Newsday's Erik Boland looks at five questions facing the Yankees in the second half of the 2016 MLB season.
1. Buy or sell?
This has been debated, really, since the Yankees got off to a 9-17 start. They’ve righted the ship to some degree but to this point haven’t put together a long stretch of consistent play that makes them look like contenders. Even with their impressive series victory over the Indians, winning three of four, the Yankees sit at 44-44, 7 1/2 games behind the Orioles. A 10-game homestand, which includes games against the Red Sox and Orioles, to open the second half will go a long way toward determining if the Bombers put assets such as relievers Aroldis Chapman (pictured) and Andrew Miller, and outfielders Carlos Beltran and Brett Gardner on the block before the trade deadline.

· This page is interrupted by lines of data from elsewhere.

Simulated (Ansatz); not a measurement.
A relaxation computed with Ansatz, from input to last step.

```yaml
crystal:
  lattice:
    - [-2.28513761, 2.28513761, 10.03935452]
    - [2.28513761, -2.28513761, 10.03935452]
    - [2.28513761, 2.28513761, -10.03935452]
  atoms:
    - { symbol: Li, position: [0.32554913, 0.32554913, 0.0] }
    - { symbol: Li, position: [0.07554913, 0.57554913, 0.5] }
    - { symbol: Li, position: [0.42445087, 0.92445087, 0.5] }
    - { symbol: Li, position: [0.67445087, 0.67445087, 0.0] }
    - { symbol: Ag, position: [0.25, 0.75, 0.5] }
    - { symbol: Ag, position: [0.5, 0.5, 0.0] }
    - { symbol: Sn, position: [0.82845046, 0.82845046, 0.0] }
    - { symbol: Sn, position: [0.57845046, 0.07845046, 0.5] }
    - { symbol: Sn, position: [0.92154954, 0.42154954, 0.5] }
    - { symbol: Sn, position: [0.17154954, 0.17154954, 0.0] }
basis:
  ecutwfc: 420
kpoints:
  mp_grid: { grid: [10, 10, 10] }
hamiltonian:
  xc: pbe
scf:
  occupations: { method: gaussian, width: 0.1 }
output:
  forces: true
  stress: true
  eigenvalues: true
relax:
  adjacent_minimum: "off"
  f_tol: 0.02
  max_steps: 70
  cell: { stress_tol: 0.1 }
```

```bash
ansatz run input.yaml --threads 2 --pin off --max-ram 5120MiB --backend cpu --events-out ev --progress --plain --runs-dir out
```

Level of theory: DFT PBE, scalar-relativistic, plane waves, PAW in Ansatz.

2. Can Beltran keep it up?
Beltran, in the final season of a three-year, $45-million deal, was the club’s first-half offensive MVP, which few saw coming. The 39-year-old, named to his ninth All-Star game, posted a .299/.338/.550 slash line at the break, leading the club in homers (19) and RBI (56). Manager Joe Girardi shudders when forced to contemplate where his .500 team would be without Beltran’s production. It is the kind of production that had teams in need of a bat sending scouts out to see the Yankees as the first half came to an end. But the veteran has been dealing with a tight right hamstring, forcing Girardi to put him almost exclusively at designated hitter the last couple of weeks of the first half. The hope is for Beltran to return to rightfield after the break but his remaining as the primary DH, of course, leads to this query ...
3. How much playing time will A-Rod get in the second half?
The DH, who turns 41 on July 27, has had just nine plate appearances since July 1, six of them on July 5 in his one start, which coincided with Beltran’s one start in right.
It has been a season of frustration for Rodriguez, who had a .220/.260/.382 first-half slash line, with eight homers and 28 RBI and there doesn’t appear to be extensive playing time in sight. His splits show why he’d become a platoon DH even before Beltran’s hamstring issue — slashing .198/.237/.333 vs. righties compared to .267/.308/.483 vs. lefties — and also why it leaked he would work on taking grounders at first base during the break. Problem is, as club insiders point out, he’s behind Mark Teixeira, Rob Refsnyder, Austin Romine, Brian McCann and maybe even Chase Headley as first-base options.
4. When does Nathan Eovaldi get back into the rotation?
The hard-throwing 26-year-old righthander looked as if he had finally reached the potential so many felt he was capable of, getting off to a 6-2 start this season with a 3.71 ERA after a victory over Tampa on May 29. But it was a quick nosedive from there, with Eovaldi going 0-4 with a 9.20 ERA over his next six starts, which earned him a spot in the bullpen in an undefined role. Girardi said the move is temporary, and it’s certainly a stretch to think Eovaldi won’t be back in the rotation at some point, but the manager didn’t exactly go out of his way to say the pitcher’s return to it would be any time soon.
5. Can Didi get even better?
Asked just before the break who he would tab as the Yankees’ first-half MVPs, Girardi named two: Beltran and Didi Gregorius. The 26-year-old shortstop, whom CC Sabathia called “our most exciting player,” slashed .298/.328/.468 in the first half, already reaching a career-high in homers with 11. The error total (12 compared to 13 all of last season) is a tad high but he’s saved more than his share of runs, consistently stopping balls hit to the hole and back up the middle that off the bat look like sure hits. “He’s on another level,” catcher Brian McCann said of Gregorius.